Weather Continues Charming (for the most part)
Trip Start Sep 05, 2010
92Trip End Dec 06, 2010
Map your own trip!
Show trip route
I bought myself a cinnamon danish and walked north to Times square to eat it. So many flashing lights! It was good to see such a famous place. After breakfast I walked east to the New York public library. Behind it there is a lovely green area called Bryant park. There is a statue of the man himself by the library with an inscription I liked so much I copied it down
"Yet let no empty gust
Of passion find an utterance in thy lay,
A blast that whirls the dust
Along the howling street and dies away;
But feelings of calm power and mighty sweep
Like currents journeying through the windless deep."
It is a verse from a poem called "The Poet" by William Cullen Bryant.
New York Public Library is spectacular. The main reading room and view when you come up the last set of steps really take the breath away. I sat in the main reading room and read for a few minutes just because. I envy all the people who were working there, what an amazing place to learn. I also went across the road where the real books are (the ones you can actually borrow) and read an old favorites for half an hour.
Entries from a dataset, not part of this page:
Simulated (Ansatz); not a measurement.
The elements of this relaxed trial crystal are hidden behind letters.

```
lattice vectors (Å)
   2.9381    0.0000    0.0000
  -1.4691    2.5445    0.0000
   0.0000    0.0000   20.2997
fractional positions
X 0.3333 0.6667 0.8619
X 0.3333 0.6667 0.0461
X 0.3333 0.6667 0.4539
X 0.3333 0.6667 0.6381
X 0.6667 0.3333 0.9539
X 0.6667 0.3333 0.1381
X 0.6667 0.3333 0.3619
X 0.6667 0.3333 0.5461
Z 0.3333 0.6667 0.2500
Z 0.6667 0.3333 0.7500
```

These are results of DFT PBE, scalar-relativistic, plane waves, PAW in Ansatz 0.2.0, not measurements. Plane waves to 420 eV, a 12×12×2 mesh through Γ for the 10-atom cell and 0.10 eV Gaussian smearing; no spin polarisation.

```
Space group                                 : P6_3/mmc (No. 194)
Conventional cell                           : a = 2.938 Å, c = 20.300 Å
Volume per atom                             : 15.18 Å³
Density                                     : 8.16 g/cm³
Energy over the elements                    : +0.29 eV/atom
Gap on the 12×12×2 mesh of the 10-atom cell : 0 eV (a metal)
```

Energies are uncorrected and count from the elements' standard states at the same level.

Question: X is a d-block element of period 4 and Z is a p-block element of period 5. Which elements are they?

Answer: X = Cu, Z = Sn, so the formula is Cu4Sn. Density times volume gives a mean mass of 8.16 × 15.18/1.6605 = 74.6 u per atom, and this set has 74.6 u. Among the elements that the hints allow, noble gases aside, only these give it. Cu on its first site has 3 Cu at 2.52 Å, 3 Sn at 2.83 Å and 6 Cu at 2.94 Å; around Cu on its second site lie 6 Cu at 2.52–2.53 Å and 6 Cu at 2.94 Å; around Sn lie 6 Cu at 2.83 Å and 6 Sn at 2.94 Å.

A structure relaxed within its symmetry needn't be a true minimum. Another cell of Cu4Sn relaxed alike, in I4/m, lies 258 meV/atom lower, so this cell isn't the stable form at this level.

After all this I went south to explore the downtown area. By 'exploring' I mean I got lost. The nice thing about New York though is it is hard to get lost for more than one block. If you are planning to get lost though I think downtown is the place to do it, though I hear right at the northern end of the island it gets complicated too. I wandered around Greenwich for a bit, it all looks very typical of the heroine in american films who lives in Manhattan
I ended up sitting by the Hudson river, eating my lunch. Fantastic view.
When I got back to Stony Brook, Lloyd and I grabbed some food and sat outside at one of the many picnic tables scattered around campus. Then we went to the pub. Loads of people turned up, it was really nice. Plus I had a long island iced tea on long island which is pretty cool. Rather strong though. . .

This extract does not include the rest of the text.